France under German occupation (Nazis occupied the southern zone starting in November 1942—Operation Case Anton
). The yellow zone was under Italian
Personal flag of Philippe Pétain, Chief of State
of Vichy France (Chef de l'État Français)
After the National Assembly under the Third Republic voted to give full powers to Philippe Pétain on 10 July 1940, the name République Française (French Republic) disappeared from all official documents. From that point on, the regime was referred to officially as the État Français (French State). Because of its unique situation in the history of France, its contested legitimacy, and the generic nature of its official name, the "French State" is most often represented in English by the synonyms "Vichy France", "Vichy regime", "government of Vichy", or in context, simply "Vichy".
The territory under the control of the Vichy government was the unoccupied, southern portion of France south of the Line of Demarcation, as established by the Armistice of 22 June 1940, and the overseas French territories, such as French North Africa, which was "an integral part of Vichy", and where all antisemitic Vichy's laws were also implemented. This was called the Unbesetztes Gebiet (Unoccupied zone) by the Germans, and known as the Zone libre (Free Zone) in France, or less formally as the "southern zone" (zone du sud) especially after Operation Anton, the invasion of the Zone libre by German forces in November 1942. Other contemporary colloquial terms for the Zone libre were based on abbreviation and wordplay, such as the "zone nono", for the non-occupied Zone.
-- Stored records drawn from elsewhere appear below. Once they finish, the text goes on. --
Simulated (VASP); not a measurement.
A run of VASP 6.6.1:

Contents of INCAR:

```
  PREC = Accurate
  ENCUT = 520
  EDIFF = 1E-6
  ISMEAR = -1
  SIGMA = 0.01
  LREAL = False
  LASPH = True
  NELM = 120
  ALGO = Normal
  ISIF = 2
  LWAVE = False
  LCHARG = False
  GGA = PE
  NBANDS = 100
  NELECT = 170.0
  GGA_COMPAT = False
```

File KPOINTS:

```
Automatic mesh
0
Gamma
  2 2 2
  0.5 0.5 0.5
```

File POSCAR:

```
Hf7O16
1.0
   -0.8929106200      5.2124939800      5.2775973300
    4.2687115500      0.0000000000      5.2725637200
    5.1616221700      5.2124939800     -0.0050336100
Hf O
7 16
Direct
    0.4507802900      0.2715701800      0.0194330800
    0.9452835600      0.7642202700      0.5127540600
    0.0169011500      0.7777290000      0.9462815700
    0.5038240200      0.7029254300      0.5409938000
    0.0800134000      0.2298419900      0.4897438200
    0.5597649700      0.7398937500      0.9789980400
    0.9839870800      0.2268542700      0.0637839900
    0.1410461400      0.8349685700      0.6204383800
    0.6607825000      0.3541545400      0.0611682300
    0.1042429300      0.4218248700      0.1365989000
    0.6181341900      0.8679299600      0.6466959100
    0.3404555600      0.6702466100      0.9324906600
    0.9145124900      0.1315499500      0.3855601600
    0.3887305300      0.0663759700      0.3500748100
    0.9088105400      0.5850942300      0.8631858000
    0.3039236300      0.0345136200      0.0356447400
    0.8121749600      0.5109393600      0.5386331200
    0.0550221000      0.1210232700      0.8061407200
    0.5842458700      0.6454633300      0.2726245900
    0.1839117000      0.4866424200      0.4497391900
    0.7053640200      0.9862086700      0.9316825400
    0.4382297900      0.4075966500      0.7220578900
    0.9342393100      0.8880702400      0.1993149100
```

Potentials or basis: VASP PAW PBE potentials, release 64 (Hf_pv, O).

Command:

In theory, the civil jurisdiction of the Vichy government extended over most of metropolitan France, French Algeria, the French protectorate in Morocco, the French protectorate of Tunisia, and the rest of the French colonial empire that accepted the authority of Vichy; only the disputed border territory of Alsace-Lorraine was placed under direct German administration. Alsace-Lorraine was officially still part of France, as the Reich never annexed the region. The Reich government at the time was not interested in attempting to enforce piecemeal annexations in the West (although it later did annex Luxembourg) – it operated under the assumption that Germany's new western border would be determined in peace negotiations that would be attended by all of the Western Allies, thus producing a frontier that would be recognised by all of the major powers. Since Adolf Hitler's overall territorial ambitions were not limited to recovering Alsace-Lorraine, and since Britain was never brought to terms, these peace negotiations never took place.
The Nazis had some intention of annexing a large swath of northeastern France and replacing that region's inhabitants with German settlers, and initially forbade French refugees from returning to this region. These restrictions, which were never thoroughly enforced, were basically abandoned following the invasion of the Soviet Union, which had the effect of turning the Nazis' territorial ambitions almost exclusively to the East. German troops guarding the boundary line of the northeastern Zone interdite were withdrawn on the night of 17–18 December 1941 although the line remained in place on paper for the remainder of the occupation.
Nevertheless, effectively Alsace-Lorraine was annexed: German law applied to the region, its inhabitants were conscripted into the Wehrmacht and pointedly the customs posts separating France from Germany were placed back where they had been between 1871–1918. Similarly, a sliver of French territory in the Alps was under direct Italian administration from June 1940 to September 1943. Throughout the rest of the country, civil servants were under the formal authority of French ministers in Vichy. René Bousquet, the head of French police nominated by Vichy, exercised his power in Paris through his second-in-command, Jean Leguay, who coordinated raids with the Nazis. German laws took precedence over French ones in the occupied territories, and the Germans often rode roughshod over the sensibilities of Vichy administrators.
On 11 November 1942, following the landing of the Allies in North Africa (Operation Torch), the Axis launched Operation Anton, occupying southern France and disbanding the strictly limited "Armistice Army" that Vichy had been allowed by the armistice.
Vichy's claim to be the legitimate French government was denied by Free France and by all subsequent French governments after the war. They maintain that Vichy was an illegal government run by traitors, having come to power through an unconstitutional coup d'état. Pétain was constitutionally appointed the Premier by President Lebrun on 16 June 1940, and he was legally within his rights to sign the armistice with Germany; yet, his decision to ask the National Assembly to dissolve itself while granting him dictatorial powers has been more controversial. Historians have particularly debated the circumstances of the vote by the National Assembly of the Third Republic, granting full powers to Pétain on 10 July 1940. The main arguments advanced against Vichy's right to incarnate the continuity of the French state were based on the pressure exerted by Pierre Laval, former Premier in the Third Republic, on the deputies in Vichy, and on the absence of 27 deputies and senators who had fled on the ship Massilia, and thus could not take part in the vote. The legitimacy of the Vichy government was recognised by the United Kingdom, the United States, and other nations, which extended diplomatic recognition to Petain's government.